NetID 2:                                                                                                                                             

Instructions

You should submit this homework assignment via Canvas. Acceptable formats are word files, text files, and pdf files. Paper submissions are not allowed and they will receive an automatic zero.

As explained during lecture and in the syllabus, assignments are done in groups. The groups have been created and assigned. Each group needs to submit only one assignment (i.e., there is no need for both partners to submit individually the same homework assignment).

Each group can submit solutions multiple times (for example, you may discover an error in your earlier submission and choose to submit a new solution set). We will grade only the last submission and ignore earlier ones.

Make sure you submit your solutions before the deadline. The policies governing academic integrity, tardiness and penalties are detailed in the syllabus.

SchoolScheduling.sqlite Database (30 points)

1.   (10 points) Write the SQL statements that perform the following operations.

a.   (1 point) First, in preparation for this section of the homework, write and execute a query that inserts a new class status with ID 4 and description “Failed” .

b.   (3 points) Start a new transaction.

c.   (3 points) Update the class status in student 1001’s schedule for class 4180 to “Completed” .

d.   (3 points) The problem now is that if the administrator forgets to set 1001’s grade for class 4180, the student will have a class marked as completed with grade 0. You want to enforce a rule that a class cannot be marked completed unless the student has already received a passing grade, i.e., a grade of at least 60.0. You want to implement your integrity rules first and then do the data updates. Abort the transaction you started in part (b) in order to undo the changes in part (c). Do not undo the changes of part (a), though.

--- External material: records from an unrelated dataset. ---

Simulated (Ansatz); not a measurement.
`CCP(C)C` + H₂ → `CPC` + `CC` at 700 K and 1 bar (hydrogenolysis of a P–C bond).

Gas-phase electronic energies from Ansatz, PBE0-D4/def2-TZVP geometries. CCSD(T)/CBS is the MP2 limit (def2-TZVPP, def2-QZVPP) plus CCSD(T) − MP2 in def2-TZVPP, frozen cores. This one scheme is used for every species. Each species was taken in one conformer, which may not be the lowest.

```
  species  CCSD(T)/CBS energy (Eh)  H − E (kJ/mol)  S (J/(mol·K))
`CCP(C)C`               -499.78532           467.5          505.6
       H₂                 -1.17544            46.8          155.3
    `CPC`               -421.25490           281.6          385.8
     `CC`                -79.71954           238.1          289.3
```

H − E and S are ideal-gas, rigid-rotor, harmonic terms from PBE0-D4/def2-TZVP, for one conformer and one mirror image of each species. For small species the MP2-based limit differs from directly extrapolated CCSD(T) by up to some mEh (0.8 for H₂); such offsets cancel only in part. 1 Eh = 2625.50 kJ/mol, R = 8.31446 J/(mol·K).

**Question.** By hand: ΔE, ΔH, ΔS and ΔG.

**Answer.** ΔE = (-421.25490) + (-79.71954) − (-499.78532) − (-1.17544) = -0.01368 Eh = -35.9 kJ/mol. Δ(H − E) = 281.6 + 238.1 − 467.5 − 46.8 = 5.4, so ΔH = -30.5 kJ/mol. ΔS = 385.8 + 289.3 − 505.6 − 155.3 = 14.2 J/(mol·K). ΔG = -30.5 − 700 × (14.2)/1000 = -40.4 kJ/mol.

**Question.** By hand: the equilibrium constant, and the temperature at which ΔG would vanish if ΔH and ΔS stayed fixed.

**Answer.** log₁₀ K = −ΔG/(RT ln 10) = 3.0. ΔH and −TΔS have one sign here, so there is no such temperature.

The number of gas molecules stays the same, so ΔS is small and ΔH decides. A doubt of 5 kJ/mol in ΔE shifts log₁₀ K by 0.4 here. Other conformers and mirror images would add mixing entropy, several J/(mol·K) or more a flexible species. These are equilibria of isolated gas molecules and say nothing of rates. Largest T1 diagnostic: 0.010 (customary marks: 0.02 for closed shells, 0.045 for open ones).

2.   (10 points) Write a query that enforces the data integrity constraint described in question Q1.d.

3.   (10 points) Write a query that enforces the following data integrity constraint: when a grade changes from a non- passing grade to a passing grade, automatically set the status of the class to completed. If the grade changes to a non-passing grade, set the class status to failed.

Homework 5 Question 6 Solution Database (10 points)

4.   (10 points) Sometimes you want to only check integrity constraints, not enforce them. One way to do that is to create a view that you examine whenever you want to verify data integrity. One such example are the constraints (e), (g), (i), (k), and (n) in Homework 5 Question 6.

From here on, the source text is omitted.